There was that word again: trying.
It’s easy to be condescending about the ”everything will be OK,” “you can do anything” brand of unrealistic American optimism. It’s a lot harder to dismiss that optimism, however, when it is rooted in the belief that yes, you can do anything—if you are willing to put in the work.
“I’m just not sure that I can do it,” I said, over and over, to my American flatmate. His answer was the same every time: “Yeah you can.” He said it not as encouragement, but as fact. The question wasn’t whether I could do it, but whether I’d be willing to stick to the training, and commit so much of my time to the pursuit.
This is a two-step, practical form of optimism: Assuming that ambitious goals can be achieved puts all the stress on the work. That way, the work itself becomes the goal, because it’s what gives value to your achievement.
“I’m not a runner,” I declared eight months ago. I was talking to one of the pacers at the Nike running club, which I occasionally joined on three-mile runs after work.
By then, I knew I had been picked in the lottery to compete in the New York marathon that fall. I couldn’t shake the thought that I had set myself up for failure. But I was determined to try to exorcise it, one run at a time. Each jog was a challenge: Even the slowest pace—”sexy” as the club calls it, or between 10 and 11 minutes per mile—felt fast to me.
The pacer I was talking to, Jodi Brodsky, was 61 years old with 54 marathons under her belt at the time. (In the months since, she’s completed four more, including her fastest-ever marathon a couple of weeks ago in Hartford, Connecticut; New York City will be her 59th race.)
Brodsky was as calmly excited about my first marathon as I was anxiously terrified by it. And when I said that it seemed impossible for me to run the marathon because I was not a runner, she nodded and said, so confidently that I nearly believed her: “Well, you are now.”
In the months that followed our conversation, I often ran with one of two training groups: Nike’s, which has a solid “sexy pace” representation, and the New York-based running team called The Dashing Whippets. The latter lives up to its name because—oof—do they dash. The first time I went to one of their workouts, I lost sight of them before I had finished starting my running app. But no one in either group ever seemed to doubt that I belonged there—that I was a runner.
Even so, I still felt like an imposter for a while. But the feeling faded gradually, leaving me with yet another lesson derived from America’s optimistic practicality: If you run, you’re a runner.
The same logic applies to other endeavors or professions. As I trained my mind to believe that I was a runner, I thought about how long it took for me to stop using awkward paraphrases and to start calling myself a writer and a journalist. I thought about how hard it still is for me to be confident in my own abilities.

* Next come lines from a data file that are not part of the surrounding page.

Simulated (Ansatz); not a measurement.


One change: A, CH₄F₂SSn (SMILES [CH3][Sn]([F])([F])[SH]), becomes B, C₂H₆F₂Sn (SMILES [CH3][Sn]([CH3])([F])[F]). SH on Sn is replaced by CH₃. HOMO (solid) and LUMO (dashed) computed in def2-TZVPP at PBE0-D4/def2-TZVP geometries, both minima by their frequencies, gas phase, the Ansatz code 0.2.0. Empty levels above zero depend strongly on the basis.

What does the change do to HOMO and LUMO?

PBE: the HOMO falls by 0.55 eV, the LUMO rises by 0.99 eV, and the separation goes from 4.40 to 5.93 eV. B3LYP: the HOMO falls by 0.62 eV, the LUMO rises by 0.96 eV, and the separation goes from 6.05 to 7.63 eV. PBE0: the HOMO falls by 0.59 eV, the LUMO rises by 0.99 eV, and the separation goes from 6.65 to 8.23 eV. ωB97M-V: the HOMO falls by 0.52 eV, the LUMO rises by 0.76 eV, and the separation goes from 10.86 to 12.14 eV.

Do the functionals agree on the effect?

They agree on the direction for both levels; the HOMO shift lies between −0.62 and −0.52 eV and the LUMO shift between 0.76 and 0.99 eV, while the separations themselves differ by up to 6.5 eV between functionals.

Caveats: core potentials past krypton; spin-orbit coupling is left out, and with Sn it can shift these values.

But no: I am a runner because I run. I am a writer because I write. Sometimes, things are as simple as you allow them to be.
Running like a girl
My cultural heritage isn’t the only reason I have a hard time owning up to my own effort and ambitions. Part of it also has to do with being a woman—which often means, necessarily, doubting yourself.
Right as I started training, I was reading a book meant to inspire teenagers to be “gutsy.” Reading it, I found myself on the verge of tears—tears of anger, and recognition. Here was an answer to the sarcastic voice in my head, asking what in the world made me think that I could run a marathon.
The voice has had a lot of experiences to draw on. It remembered all the times, growing up, that I had been made fun of—for running, playing, or even just feeling like a girl. All the times others had assumed, and I had assumed, that I would not be good at sports. And it remembered the equally dangerous brand of benevolence that had often discouraged me from pursuing adventure or taking risks or pushing boundaries.
It’s only since moving to the US that I’ve fully embraced feminism as a way to reflect on my own experience. It may be the particular historical moment we’re in as well as the physical place. But I now live surrounded by a culture, and a city, that understands the importance of fighting for gender equality.
And with that understanding in mind, I knew I wasn’t going to let my fearful teenage self stop me from taking on a new challenge. Uncomfortable as it was, I took her out on runs with me, and I explored what I was capable of.
A couple of months in, the training was no longer about the marathon—it was about doing something that I liked, and that I wanted to do. It was about building a relationship with my body that wasn’t only based on shape and size, but on strength and performance.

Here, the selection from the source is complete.